“If” is the single most important word in personal finance.

It’s the word that everything hinges on, and it’s also the reason that, in the end, your personal finance success rides on your shoulders, not anyone else’s.

That can be a difficult thing for many to hear, but it’s true. Every situation you’re in is a mix of factors that you control and factors outside of your control. If you take charge of a situation and make the most of the factors you can control, you maximize your chances of success. It’s never a guarantee, of course, but over time it makes all of the difference in the world.

Here are nine examples of “ifs” that show how your choices make the difference between success and failure. Of course, these aren’t the only “ifs” in each situation, but they’re among the biggest ones and they are ones that you control.

You can get a good-paying job if you have marketable skills that an employer wants to pay for. More than anything, employers need specific skills, and they’re willing to pay for those skills, especially if they’re uncommon. However, it’s up to you to build those skills.

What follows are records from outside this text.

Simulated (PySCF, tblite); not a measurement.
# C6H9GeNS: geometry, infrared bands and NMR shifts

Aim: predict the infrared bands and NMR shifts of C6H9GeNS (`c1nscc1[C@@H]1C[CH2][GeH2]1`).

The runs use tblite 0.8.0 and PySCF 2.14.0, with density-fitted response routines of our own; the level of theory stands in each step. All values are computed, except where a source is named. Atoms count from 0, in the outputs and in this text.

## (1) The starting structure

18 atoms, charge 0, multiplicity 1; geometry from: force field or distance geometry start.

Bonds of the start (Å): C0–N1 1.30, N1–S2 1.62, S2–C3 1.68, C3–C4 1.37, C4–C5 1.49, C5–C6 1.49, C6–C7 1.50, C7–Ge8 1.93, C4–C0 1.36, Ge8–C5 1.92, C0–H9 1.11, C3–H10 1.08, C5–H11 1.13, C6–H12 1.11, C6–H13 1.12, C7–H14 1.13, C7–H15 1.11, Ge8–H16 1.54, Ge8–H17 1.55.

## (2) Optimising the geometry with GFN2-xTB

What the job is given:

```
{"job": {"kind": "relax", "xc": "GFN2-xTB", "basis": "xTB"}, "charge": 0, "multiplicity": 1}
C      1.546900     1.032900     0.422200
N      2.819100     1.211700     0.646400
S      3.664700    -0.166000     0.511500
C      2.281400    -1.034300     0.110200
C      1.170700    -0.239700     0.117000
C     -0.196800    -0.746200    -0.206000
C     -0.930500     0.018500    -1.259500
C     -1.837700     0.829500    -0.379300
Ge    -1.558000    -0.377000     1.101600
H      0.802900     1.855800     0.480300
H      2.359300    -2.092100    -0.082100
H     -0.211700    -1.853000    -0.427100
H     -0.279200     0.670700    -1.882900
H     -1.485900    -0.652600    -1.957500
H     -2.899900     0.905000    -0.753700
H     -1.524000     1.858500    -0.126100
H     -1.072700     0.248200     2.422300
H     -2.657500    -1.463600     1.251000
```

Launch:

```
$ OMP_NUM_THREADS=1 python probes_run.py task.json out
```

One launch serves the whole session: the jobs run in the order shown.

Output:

You can start a successful side business if you have a good idea and the work ethic to make it happen. Many people have started successful side businesses in their spare time – I’m one of them. However, you can’t just show up and expect magic to happen. You have to have an idea that others are interested in and the willingness to actually work to build that idea into something.

You can retire early if you’re willing to spend significantly less than you earn and save that difference. Retiring early is not a pipe dream. It can be done. I know people who have done it and I’m on the path to doing so. However, simply wanting it isn’t going to make it happen. You have to be willing to spend quite a bit less than what you earn, which means real lifestyle choices, and you also have to save that difference and invest it properly.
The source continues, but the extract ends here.